Cleanup attempt on Wright-Duffy deal raises more questions
Harper spokesperson's talk-show round provokes harangue in QP about what Harper knew
The prime minister's director of communications hit the talk-show circuit this weekend to explain Stephen Harper's handling of the Wright-Duffy affair, but may have raised more questions about how much Harper knew and what he did with that knowledge.
In question period Monday in the House of Commons, Opposition Leader Tom Mulcair pounced on the fact that Jason MacDonald referred to "the coverup that we now know took place" when he spoke to media interviewers about the repayment of Senator Mike Duffy's inappropriate expenses.
Why has the prime minister not dismissed everyone in his office involved in the coverup, demanded Mulcair.

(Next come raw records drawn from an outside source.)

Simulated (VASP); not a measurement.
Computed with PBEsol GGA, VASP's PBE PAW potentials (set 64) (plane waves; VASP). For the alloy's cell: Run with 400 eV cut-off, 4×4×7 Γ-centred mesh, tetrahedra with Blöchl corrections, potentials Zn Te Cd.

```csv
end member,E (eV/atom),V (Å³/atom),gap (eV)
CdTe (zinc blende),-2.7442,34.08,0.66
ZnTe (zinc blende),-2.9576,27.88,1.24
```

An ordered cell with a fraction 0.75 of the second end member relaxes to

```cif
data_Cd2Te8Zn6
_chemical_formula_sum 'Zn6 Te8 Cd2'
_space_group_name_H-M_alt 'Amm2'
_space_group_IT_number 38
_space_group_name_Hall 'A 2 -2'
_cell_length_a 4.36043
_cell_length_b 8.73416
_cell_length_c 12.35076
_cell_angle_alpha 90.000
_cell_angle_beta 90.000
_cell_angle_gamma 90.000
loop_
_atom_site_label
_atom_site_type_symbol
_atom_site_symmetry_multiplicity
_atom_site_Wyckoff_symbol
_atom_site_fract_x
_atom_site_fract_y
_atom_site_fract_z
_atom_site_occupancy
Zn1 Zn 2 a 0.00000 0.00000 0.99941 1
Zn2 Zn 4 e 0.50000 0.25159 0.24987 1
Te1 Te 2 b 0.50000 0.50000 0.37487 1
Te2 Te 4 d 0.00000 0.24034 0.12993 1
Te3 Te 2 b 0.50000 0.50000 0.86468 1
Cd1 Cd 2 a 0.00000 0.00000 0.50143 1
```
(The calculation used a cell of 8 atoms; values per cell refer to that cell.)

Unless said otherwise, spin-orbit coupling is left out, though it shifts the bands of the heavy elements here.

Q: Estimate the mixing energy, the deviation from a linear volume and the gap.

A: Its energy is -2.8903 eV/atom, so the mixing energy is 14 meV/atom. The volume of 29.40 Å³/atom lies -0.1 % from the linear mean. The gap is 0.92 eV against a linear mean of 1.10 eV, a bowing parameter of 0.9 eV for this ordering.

Speaking for the prime minister, who was not in the House, Harper's parliamentary secretary Paul Calandra pointed out, as he did several times during question period, that only Nigel Wright, the prime minister's former chief of staff, and Duffy are the focus of the RCMP investigation of the repayment of Duffy's expenses.
Both Wright and Duffy are being scrutinized by the RCMP for possible criminal charges because Wright personally paid Duffy's expenses in exchange for certain conditions demanded by Duffy.
Jason MacDonald talked to CTV, Global and CBC Radio's The House on Saturday and Sunday about an email exchange detailed in documents the RCMP released to an Ottawa court last week.
The emails seem to relate to an early attempt by Wright to arrange for the Conservative Party to repay $32,000 of Senator Mike Duffy's inappropriate expenses as well as his legal fees.
In an email dated Feb. 22, Wright contacted Benjamin Perrin, Harper's legal counsel, as well as others in the PMO, and referred to "point three" in a legal agreement that had been worked out between Duffy and the Prime Minister's Office. Wright, as chief of staff, was the head of the PMO.
Keeping Duffy 'whole'
"Point three" was a demand of Duffy's, communicated through his lawyer, that "there be an arrangement to keep him [Duffy] whole on the repayment. His legal fees will also be reimbursed." Keeping Duffy "whole" is thought to mean he wouldn't be personally out of pocket over the reimbursement of his expenses.
In the same email, Wright said, "I do want to speak to the PM before everything is considered final." The RCMP documents relate that less than an hour later, Wright followed up with another email, saying, "We are good to go with the PM."
Once it became known that Duffy's ill-claimed expenses were actually $90,000, the Conservative Party backed out, and Wright stepped in to cover the debt out of his own resources.
MacDonald told several interviewers over the weekend, that "good to go" meant the prime minister was merely agreeing Duffy must pay his own expenses. Asked why the prime minister would need to approve such an obvious question, MacDonald explained it was because Duffy didn't want to co-operate, and Harper's word was necessary to compel him to pay up.
Senator Gerstein's role
MacDonald was also asked if the prime minister knew Senator Irving Gerstein, the Conservative Party's official fundraiser, approached the private accounting firm Deloitte to (unsuccessfully) persuade the auditors to halt their examination of Duffy's expenses.
MacDonald said the prime minister had no knowledge of Gerstein's intervention and also didn't know Gerstein was willing to have the Conservative Party repay Duffy's expenses as long as the amount was $32,000 and no more.
Harper has confirmed the party paid Duffy's $13,000 lawyer's bill, but has never explained what the legal work was for.
When MacDonald was asked why Gerstein still holds the position of party fundraiser, he didn't directly answer. In the House of Commons Monday, Mulcair also asked why Gerstein has not been evicted from the Conservative caucus.
To many of the questions, Calandra kept referring to an incident 17 years ago when Mulcair, then a provincial Liberal MNA in Quebec, was offered a possible bribe by the then mayor of Laval who is now facing charges. Mulcair has said he didn't know what the envelope was, and didn't report it to the police until 2011.
At one point, Calandra intoned "the poor NDP" who had to choose a leader whom he described as a "corrupt Liberal."
The NDP at times heckled Calandra with cries of "coverup, coverup, criminal activity."
Calandra did not provide an explanation why other people in the PMO, other than Wright, have not also been dismissed, given the RCMP documents make it clear they knew of the deal to have Wright pay off Duffy.